High MOI Putter
The Sakata Lab line is where Honma shows off what its Japanese factory can do, and the Infinite Circle H is the forgiving end of that range for 2025. Where the blades in the family reward a hard arc and punish a miss, this is a high MOI mallet built to hold its line when you catch the ball off center. The name points straight at the head shape, a rounded profile with a circular alignment element that frames the ball at address.
Two specs tell you who this is for. It's face balanced, so rest the shaft across your finger and the face points at the sky instead of the toe dropping down. The head barely rotates through the stroke, which is what you want if you putt straight back and straight through. Pair that with a high MOI head that resists twisting on mishits, and you have a putter that forgives the two things amateurs do most: a stroke that isn't a true arc, and contact that isn't dead center.
Honma also gave it an alignment aid, which the blades in this line deliberately leave off. If you line up the putter to a target and trust the picture, that's a real difference. This is the Sakata Lab putter for players who want the Japanese milling and finish without signing up for a stroke that demands perfection.
Design
The Infinite Circle H is a mallet with weight pushed to the perimeter, which is how Honma gets the high MOI. The mass sits far from the center of the face, so an off-center strike twists the head less and the ball leaves closer to your intended line. The circular alignment feature is the visual anchor. It sits on the crown and gives you a shape to square to the target, and it's the reason the face-balanced setup and the aiming help work together instead of pulling in different directions. Face balancing comes from where the weight sits relative to the shaft axis, and Honma tuned this head to want to stay square rather than rotate. That's the right pairing for a straight stroke. The Sakata finishing still shows up in the milling and the way the head sits behind the ball, so you get the craftsmanship Honma is known for in a shape that actually helps you. This is not a feel-first blade asking you to earn every putt. It's a stability-first mallet that happens to be built by a company that cares how a putter looks and rolls.
Who It's For
- Putting with a straight back and through stroke that a face-balanced head keeps square instead of fighting.
- Missing the center of the face often enough that high MOI forgiveness saves your distance and line.

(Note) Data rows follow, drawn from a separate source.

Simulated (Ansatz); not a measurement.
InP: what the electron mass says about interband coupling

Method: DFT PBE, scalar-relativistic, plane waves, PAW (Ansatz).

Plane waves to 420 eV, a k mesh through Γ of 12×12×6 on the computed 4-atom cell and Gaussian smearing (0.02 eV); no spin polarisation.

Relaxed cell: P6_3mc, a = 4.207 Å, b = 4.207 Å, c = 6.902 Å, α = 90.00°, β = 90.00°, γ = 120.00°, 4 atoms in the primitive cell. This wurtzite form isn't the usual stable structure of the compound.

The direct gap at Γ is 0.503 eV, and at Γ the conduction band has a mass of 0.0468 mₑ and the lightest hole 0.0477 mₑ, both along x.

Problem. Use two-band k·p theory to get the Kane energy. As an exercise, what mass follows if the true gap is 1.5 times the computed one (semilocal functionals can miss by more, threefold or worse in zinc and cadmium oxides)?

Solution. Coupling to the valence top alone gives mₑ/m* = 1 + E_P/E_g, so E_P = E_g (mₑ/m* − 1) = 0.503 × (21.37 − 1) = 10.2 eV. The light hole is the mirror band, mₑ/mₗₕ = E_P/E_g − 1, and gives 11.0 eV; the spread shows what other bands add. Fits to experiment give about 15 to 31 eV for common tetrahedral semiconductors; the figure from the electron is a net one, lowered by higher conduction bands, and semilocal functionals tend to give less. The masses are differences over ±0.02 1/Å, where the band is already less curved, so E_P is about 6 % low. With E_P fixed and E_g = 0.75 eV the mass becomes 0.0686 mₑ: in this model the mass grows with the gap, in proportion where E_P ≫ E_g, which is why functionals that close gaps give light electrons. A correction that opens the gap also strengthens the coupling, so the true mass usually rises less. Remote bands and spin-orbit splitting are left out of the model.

- Wanting the help of a clear aiming aid rather than aiming off the raw shape of a blade.
Technology
About Honma
Honma brings a distinctive approach to putter design, focusing on quality materials, precision manufacturing, and performance-driven engineering.
Specifications
| Brand | Honma |
| Model | Sakata Lab Infinite Circle H |
| Year | 2025 |
| Type | High MOI |
| Toe hang | Face balanced |
| Alignment aid | Yes |
| MSRP | $250 |
Frequently Asked Questions
- What does face balanced mean on the Honma Infinite Circle H?
- Rest the shaft across your finger and the face points straight up at the sky rather than the toe hanging down. That tells you the head resists rotating through the stroke. It suits a golfer who putts straight back and straight through. If your stroke swings on a strong arc, a toe hang putter would match your motion better and this one would feel like it's resisting you.
- Is the Infinite Circle H forgiving on off-center hits?
- Yes, that's the point of the high MOI design. Honma pushed the weight to the perimeter of the mallet head, so a strike off the heel or toe twists the face less than it would on a blade. The ball holds its line and keeps more of its speed, which protects your distance control on the misses you don't strike flush.
- Does this putter have an alignment aid?
- It does. The Infinite Circle H has a circular alignment feature on the crown that frames the ball and gives you a shape to square to your target. That's a real difference from the blades in the Sakata Lab line, which are left clean with no sightline. If you aim by lining the putter to a target, this is the one in the family built for that.
- How is the Infinite Circle H different from the Sakata Lab blades?
- It's the opposite tool for a different golfer. The blades are toe hang heads with no alignment aid, made for a feel player with a pronounced arc. The Infinite Circle H is a face-balanced, high MOI mallet with an aiming aid, made for a straight stroke and built to forgive mishits. Same factory and finishing, very different intent.
- What is the Sakata Lab name about?
- Sakata is where Honma's factory in northern Japan sits, and it's where the company hand-finishes and mills its clubs. The Sakata Lab name signals that the milling and finish are a selling point. With the Infinite Circle H you get that craftsmanship in a forgiving mallet rather than a demanding blade.